Joe Biden didn't just compromise with segregationists. He fought for their cause in schools, experts say

  • by:
  • Source: NBC News
  • 07/31/2020
In a 1975 Senate hearing, the legendary civil rights lawyer Jack Greenberg had something to say to freshman Sen. Joe Biden.

Greenberg, longtime director of the NAACP Legal Defense Fund, took Biden to task for sponsoring a bill that would limit the power of courts to order school desegregation with busing. It was a move that followed the wishes of many of Biden’s white constituents in Delaware.

The bill “heaves a brick through the window of school integration,” said Greenberg, one of the lawyers who had won the Brown v. Board of Education case that ended legal school segregation 21 years earlier. And according to Greenberg, Biden was the man with his hand on the brick.
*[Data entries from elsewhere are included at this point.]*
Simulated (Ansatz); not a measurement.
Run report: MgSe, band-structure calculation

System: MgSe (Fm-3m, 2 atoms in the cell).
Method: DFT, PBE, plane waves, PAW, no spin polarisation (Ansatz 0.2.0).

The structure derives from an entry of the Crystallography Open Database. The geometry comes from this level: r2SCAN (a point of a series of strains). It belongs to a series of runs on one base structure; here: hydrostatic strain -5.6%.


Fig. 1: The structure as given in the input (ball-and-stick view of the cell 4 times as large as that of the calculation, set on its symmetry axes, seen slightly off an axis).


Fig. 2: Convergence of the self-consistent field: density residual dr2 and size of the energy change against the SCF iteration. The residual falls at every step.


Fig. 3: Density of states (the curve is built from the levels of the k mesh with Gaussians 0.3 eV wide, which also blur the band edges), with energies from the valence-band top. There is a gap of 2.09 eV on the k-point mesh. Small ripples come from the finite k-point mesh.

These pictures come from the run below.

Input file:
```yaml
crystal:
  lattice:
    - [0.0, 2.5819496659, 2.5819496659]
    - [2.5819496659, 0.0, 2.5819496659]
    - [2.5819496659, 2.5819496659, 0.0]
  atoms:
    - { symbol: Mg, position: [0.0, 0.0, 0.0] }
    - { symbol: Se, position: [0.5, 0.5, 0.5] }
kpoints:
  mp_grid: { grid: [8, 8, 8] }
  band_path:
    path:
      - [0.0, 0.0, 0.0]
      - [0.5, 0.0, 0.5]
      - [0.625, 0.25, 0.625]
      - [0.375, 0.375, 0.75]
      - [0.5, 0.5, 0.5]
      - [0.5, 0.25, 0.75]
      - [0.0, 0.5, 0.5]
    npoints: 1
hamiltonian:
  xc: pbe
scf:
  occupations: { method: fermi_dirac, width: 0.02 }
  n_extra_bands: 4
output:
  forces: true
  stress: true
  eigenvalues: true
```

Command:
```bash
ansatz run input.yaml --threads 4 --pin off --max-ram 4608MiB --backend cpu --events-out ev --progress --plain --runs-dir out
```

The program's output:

Biden’s role in fighting student busing more than four decades ago has received renewed attention after the 76-year-old presidential candidate touted his ability to compromise with segregationists during his long Senate career. Biden said he disagreed strongly with these southerners’ views but needed to work with them to get things done. Biden’s comments set off a firestorm among his political rivals and some political analysts, who described his language as offensive and anachronistic.

But political experts and education policy researchers say Biden, a supporter of civil rights in other arenas, did not simply compromise with segregationists — he also led the charge on an issue that kept black students away from the classrooms of white students. His legislative work against school integration advanced a more palatable version of the “separate but equal” doctrine and undermined the nation’s short-lived effort at educational equality, legislative and education history experts say.